Using a theorem of Masser it is possible to show that the quantities $(A_N)^6$ listed are rational numbers. It seems reasonable to show using his arguments that they must be integral, but this would involve digging deeper into coefficients of modular polynomials.
The reference to look up is the monograph by Masser:
D. Masser, Elliptic Functions and Transcendence, Springer Lecture Notes in Math., vol. 477, 1975.
In Appendix I, he considers the function,
$$\Psi(\tau) := \frac{3E_4(\tau)}{2E_6(\tau)} \biggl(E_2(\tau) - \frac{3}{\pi\, \mathrm{Im}(\tau)} \biggr),$$
for $\tau \in \mathbb{H} = \{ \tau \in \mathbb{C} \mid \mathrm{Im}(\tau) > 0 \}$. Now $\Psi$ is invariant under the action of $\mathrm{SL}_2(\mathbb{Z})$, but it is not holomorphic on $\mathbb{H}$. Here $E_4(\tau)$ and $E_6(\tau)$ are normalized Eisenstein series: for $q = e^{2\pi i \tau}$,
$$E_4(\tau) = 1 + 240 \sum_{n=1}^{\infty} \sigma_3(n)q^n,$$
$$E_6(\tau) = 1 - 504 \sum_{n=1}^{\infty} \sigma_5(n)q^n.$$
We also have the discriminant function,
$$\Delta(\tau) = \frac{E_4(\tau)^3-E_6(\tau)^2}{1728} = \eta(\tau)^{24} = q \prod_{m=1}^{\infty} (1 - q^m)^{24},$$
and the $j$-invariant,
$$j(\tau) = \frac{E_4(\tau)^3}{\Delta(\tau)},$$
which is a modular function. If $\tau \in \mathbb{H}$ is a quadratic irrationality, then $j(\tau)$ is an algebraic integer.

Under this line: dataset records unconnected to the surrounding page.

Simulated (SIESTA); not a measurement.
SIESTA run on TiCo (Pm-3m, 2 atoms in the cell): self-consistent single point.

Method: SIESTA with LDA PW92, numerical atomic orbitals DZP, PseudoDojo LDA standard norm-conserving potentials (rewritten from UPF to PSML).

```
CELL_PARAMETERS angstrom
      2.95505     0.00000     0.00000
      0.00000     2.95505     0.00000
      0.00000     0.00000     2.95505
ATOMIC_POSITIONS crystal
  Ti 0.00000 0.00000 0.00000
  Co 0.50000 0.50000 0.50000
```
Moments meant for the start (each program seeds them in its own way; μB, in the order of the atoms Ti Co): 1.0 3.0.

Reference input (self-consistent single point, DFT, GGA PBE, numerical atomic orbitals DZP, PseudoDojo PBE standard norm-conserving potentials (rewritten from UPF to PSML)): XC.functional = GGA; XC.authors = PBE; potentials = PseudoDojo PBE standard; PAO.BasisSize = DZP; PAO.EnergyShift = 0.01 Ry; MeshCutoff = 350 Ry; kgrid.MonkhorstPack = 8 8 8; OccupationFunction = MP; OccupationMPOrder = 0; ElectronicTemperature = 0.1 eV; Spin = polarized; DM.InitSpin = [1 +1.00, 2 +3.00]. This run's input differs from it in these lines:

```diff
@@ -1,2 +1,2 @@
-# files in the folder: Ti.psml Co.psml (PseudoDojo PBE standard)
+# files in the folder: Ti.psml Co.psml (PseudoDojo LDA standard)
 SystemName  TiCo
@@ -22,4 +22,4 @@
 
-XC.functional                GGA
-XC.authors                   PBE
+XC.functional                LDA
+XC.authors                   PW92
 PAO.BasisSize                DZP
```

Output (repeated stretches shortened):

Theorem (Masser, 1975): Let $\tau \in \mathbb{H}$. If $\tau$ is a quadratic irrationailty not equivalent to $i=\sqrt{-1}$, then $\Psi(\tau) \in \mathbb{Q}(j(\tau))$.
Now for $\tau \in \mathbb{H}$, set
$$\Phi(\tau) := \left( \frac{E_2(\tau) - \dfrac{3}{\pi\,\mathrm{Im}(\tau)}}{\eta(\tau)^4} \right)^6 = \frac{ \biggl( E_2(\tau) - \dfrac{3}{\pi\,\mathrm{Im}(\tau)} \biggr)^6}{\Delta(\tau)}.$$
Claim: Suppose that $\tau \in \mathbb{H}$ is a quadratic irrationality not equivalent to $i$ or $e^{2\pi i/3}$. Then $\Phi(\tau) \in \mathbb{Q}(j(\tau))$ and so then is algebraic.
To prove this multiply top and bottom by $E_4(\tau)^6 E_6(\tau)^6$ (why we avoid $i$ and $e^{2\pi i /3}$), we have
$$\Phi(\tau) = \Psi(\tau)^6 \cdot \frac{2^6 E_6(\tau)^6}{3^6 \Delta(\tau) E_4(\tau)^6}.$$
Now $E_6^6/(\Delta E_4^6)$ is a modular function and so is an element of $\mathbb{Q}(j)$. In fact it is simply
$$\frac{E_6(\tau)^6}{\Delta(\tau) E_4(\tau)^6} = \frac{(j(\tau)-1728)^3}{j(\tau)^2}.$$
In any event this, together with Masser's theorem, implies that $\Phi(\tau) \in \mathbb{Q}(j(\tau))$, which proves the claim.
On a final note, Masser shows more explicitly (see equation (106) in his App. I) that when $\tau$ is a quadratic irrationality not equivalent to $i$,
$$\Psi(\tau) = 9\gamma_{\tau}\cdot j(\tau) + \frac{3}{2} \cdot \frac{7j(\tau)-6912}{j(\tau) - 1728},$$
where $\gamma_\tau \in \mathbb{Q}$ is an expression in terms of the coefficients of modular polynomials. Since $j(\tau)$ is an algebraic integer, determining more information about $\gamma_{\tau}$ may lead to showing that $D^3 \Phi(\tau)$ is an algebraic integer in general ($D$ the fundamental discriminant for $\tau$).
In the case of class number 1, Masser includes a table of the values of $\Psi(\tau_N)$, so showing that $(A_N)^6$ is an integer in these cases can likely be deduced from his table (I did not have time to verify it).